Notes on The Social and Natural Environment of Fossil Capitalism
May 21, 2020 — Bradley Venner
Elmar Altvater was a German political scientist, who died in 2018. He reviewed Burkett’s Marxism and Ecological Economics, mentioning the critical role of renewable energy in overcoming fossil capitalism. This essay was written the year before the review. His webpage is at http://www.elmaraltvater.net. Only a few of his articles are in English, sadly. Many of his articles are in Spanish.
From the biography on his web page
Many of Elmar’s books since the late 1980s (including the books we co-authored) revolve around his main insight (based on the readings of Nicolas Georgescu-Roegen’s work on thermodynamics and economic development), namely that all economic transactions do not only exhibit a value dimension, but also a material and energetic dimension
This is similar to the matter, energy, information triad I’ve been working with (based on the RMI and value-flows ontologies), but with information or sign instead of value.
Onto the article:
The congruence of capitalism, fossil energy, rationalism and industrialism is perfect.
This extends Nancy Fraser’s idea of capitalism as a way of life in a materialist direction, in particular highlighting the close relationship between the energy system.
Altvater’s discussion of peak oil is dated. Perhaps it was 2007 when Steve Byers was discussing this with us. This might have been the peak of peak oil. On the other hand, the Second Iraq War had just ended and the conflicts over oil seemed never-ending (as they still do).
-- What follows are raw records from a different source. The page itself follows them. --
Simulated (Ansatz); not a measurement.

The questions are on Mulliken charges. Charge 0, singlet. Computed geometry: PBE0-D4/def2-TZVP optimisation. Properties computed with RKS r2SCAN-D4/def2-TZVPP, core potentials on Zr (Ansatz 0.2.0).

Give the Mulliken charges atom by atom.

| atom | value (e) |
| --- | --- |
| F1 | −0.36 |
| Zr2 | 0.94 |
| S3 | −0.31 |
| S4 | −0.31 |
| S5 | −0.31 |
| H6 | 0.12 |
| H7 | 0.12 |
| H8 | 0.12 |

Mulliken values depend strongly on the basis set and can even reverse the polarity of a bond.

A system based on renewable energy also needs a certain congruence of social form, technology, economic regulation and the energy used, which in this case can be understood as involving a ‘solar revolution’.
Or a democratic renewable energy transition.
The ‘solar revolution’ is also a semiotic revolution. The ability of symbolic processing by machines allows for highly flexible energy networks. The ability of weather prediction to help design and manage renewable networks is profound.
Altvater’s paper predated the Energiewende (energy transition) by three years.